The compact crossovers segment in Europe has been growing briskly in recent years, but in the first quarter of 2019 that growth has stalled as the segment grew by just 1% to 476.000 sales. That means it now makes up 11,7% of the total Euorpean car market, up from 11,1% in 2018. We’ve separated the tables of the compact and midsized crossover segments but still feature them in one post and in one graph as the models in these classes are so close to each other in size and there are so many different opinions on which models belong in which of these segments. Combined, sales in these segments are down 1,5% to 14,2% of the total European car market, and VW Group improves its share of these segments to 23,7% while Renault-Nissan is down to 20,6% and PSA grows to 18,8% of these segments combined, for a whopping 63,1% share by just three manufacturers. The traditional class leader Nissan Qashqai loses a significant chunk of its advantage over its rivals with a loss of 18% and almost 3 percentage points of share. The Volkswagen Tiguan in 2nd place is also down, but by just 4% while the #3 Peugeot 3008 sees stable sales and therefore closes in on its two rivals. The Ford Kuga loses more than a fifth of its sales and is knocked off its 4th place by the Toyota C-HR, up 13%. The C-HR also passes the two South-Korean players Hyundai Tucson and Kia Sportage, both down by double digits. The Renault Kadjar, freshly facelifted, is down 4% and feels the Skoda Karoq and Opel/Vauxhall Grandland X breathing down its neck.
Note: clicking on the model name opens the sales data page for that model; clicking year in the legend turns the display for that year on/off
The Seat Ateca and Jeep Compass move past the Mazda CX-5 which is down 15%. Mazda is launching the CX-30 this year, positioned just below the CX-5. We welcome the Citroën C5 Aircross to the charts, which is still in startup mode and hasn’t shown its true potential yet. Considering the success of its platform siblings 3008 and Grandland X, the C5 Aircross is destined to claim a healthy share of the segment, but a top-10 position in this competitive environment will be tough. The Mitsubishi Eclipse Cross is struggling to gain even 2% share of the class, although its polarizing styling probably also stands in the way of high volumes. The Subaru XV, despite still being relatively fresh, is already down 14%, while the new generation Jeep Wrangler is on track for a record year for the iconic nameplate. At the bottom of the ranking, the Hyundai Nexo arrives as Europe’s only hydrogen-only crossover, with 55 sales still an absolute niche model but also a showcase of the technological prowess of the Koreans.

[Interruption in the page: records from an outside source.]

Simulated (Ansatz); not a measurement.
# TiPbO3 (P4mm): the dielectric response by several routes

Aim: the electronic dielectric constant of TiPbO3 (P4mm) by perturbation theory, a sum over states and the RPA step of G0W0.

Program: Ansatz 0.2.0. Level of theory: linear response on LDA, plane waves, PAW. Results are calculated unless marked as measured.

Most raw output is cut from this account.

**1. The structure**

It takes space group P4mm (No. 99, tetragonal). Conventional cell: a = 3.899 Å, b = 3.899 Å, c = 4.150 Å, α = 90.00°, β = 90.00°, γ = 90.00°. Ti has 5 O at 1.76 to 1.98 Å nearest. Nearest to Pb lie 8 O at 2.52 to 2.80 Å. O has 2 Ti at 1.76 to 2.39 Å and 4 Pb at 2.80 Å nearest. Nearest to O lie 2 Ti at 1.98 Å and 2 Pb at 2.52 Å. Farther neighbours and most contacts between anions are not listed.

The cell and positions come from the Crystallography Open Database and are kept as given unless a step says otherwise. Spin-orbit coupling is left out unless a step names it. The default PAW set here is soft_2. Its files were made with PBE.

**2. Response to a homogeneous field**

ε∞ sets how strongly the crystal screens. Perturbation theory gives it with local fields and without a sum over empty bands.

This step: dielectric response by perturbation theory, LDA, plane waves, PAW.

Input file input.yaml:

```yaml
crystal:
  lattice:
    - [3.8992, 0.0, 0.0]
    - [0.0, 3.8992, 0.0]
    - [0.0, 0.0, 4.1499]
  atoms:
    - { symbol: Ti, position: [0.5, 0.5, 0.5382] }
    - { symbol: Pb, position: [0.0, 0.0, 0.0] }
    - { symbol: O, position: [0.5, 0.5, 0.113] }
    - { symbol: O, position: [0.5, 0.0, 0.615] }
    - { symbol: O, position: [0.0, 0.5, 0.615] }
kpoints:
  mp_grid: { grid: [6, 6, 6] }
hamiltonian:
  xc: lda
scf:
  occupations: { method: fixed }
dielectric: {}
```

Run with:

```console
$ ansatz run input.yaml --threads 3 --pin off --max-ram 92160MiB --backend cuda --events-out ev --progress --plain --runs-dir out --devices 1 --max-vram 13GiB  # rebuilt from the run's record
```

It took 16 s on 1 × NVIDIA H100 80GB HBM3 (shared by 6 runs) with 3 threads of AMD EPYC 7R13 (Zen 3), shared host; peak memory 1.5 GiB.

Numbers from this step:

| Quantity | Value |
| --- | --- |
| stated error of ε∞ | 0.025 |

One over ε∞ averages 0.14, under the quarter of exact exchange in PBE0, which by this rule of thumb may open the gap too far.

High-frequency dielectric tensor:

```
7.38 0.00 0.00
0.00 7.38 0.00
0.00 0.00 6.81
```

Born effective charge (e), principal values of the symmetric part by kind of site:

In 2019 we won’t see a lot of product news, except for a next generation SsangYong Korando (of which an all-electric version is planned) and perhaps MG will bring the HS to its UK dealers.
The midsized crossover segment has been growing at lightning speed in recent years due to an influx of new players to the class. However, this growth has stalled in the first quarter of 2019 with a decline in deliveries of 11% to just over 100.000 units. The main victim (or culprit) of this downfall is the Renault-Nissan Group as the former #2 of the segment segment (in 2016 and 2017) Nissan X-Trail loses two thirds of its volume as the brand was unprepared for the WLTP standards and had to stop sales of some versions. Its platform sibling Renault Koleos is down by almost half and will be updated later this year. This leaves the X-Trail in 7th place and the Koleos in 9th, with a combined 8,4% share of the segment, compared to 19,2% in Q1 of 2018. The top-3 is turned upside down from 2018, with the Skoda Kodiaq taking the top spot while the former leader Peugeot 5008 is relegated to third place with a loss of 18%. The Toyota RAV4 maintains its #2 spot as the new generation has arrived in showrooms. Big winner in the segment is the Mitsubishi Outlander, thanks to its PHEV version which has a take rate of 74% as plug-in hybrids are due for a comeback. The Volkswagen Tiguan Allspace is down 4% and distances the Honda CR-V, down 14% as the new generation is still gaining traction. The hybrid version of that model should help it reach new heights in terms of sales. The Seat Tarraco arrived in the first quarter and hasn’t shown its true potential yet, but considering it’s a poorly disguised but cheaper copy of the Tiguan Allspace but without the VW logo, it should be able to reach about half of that model’s sales.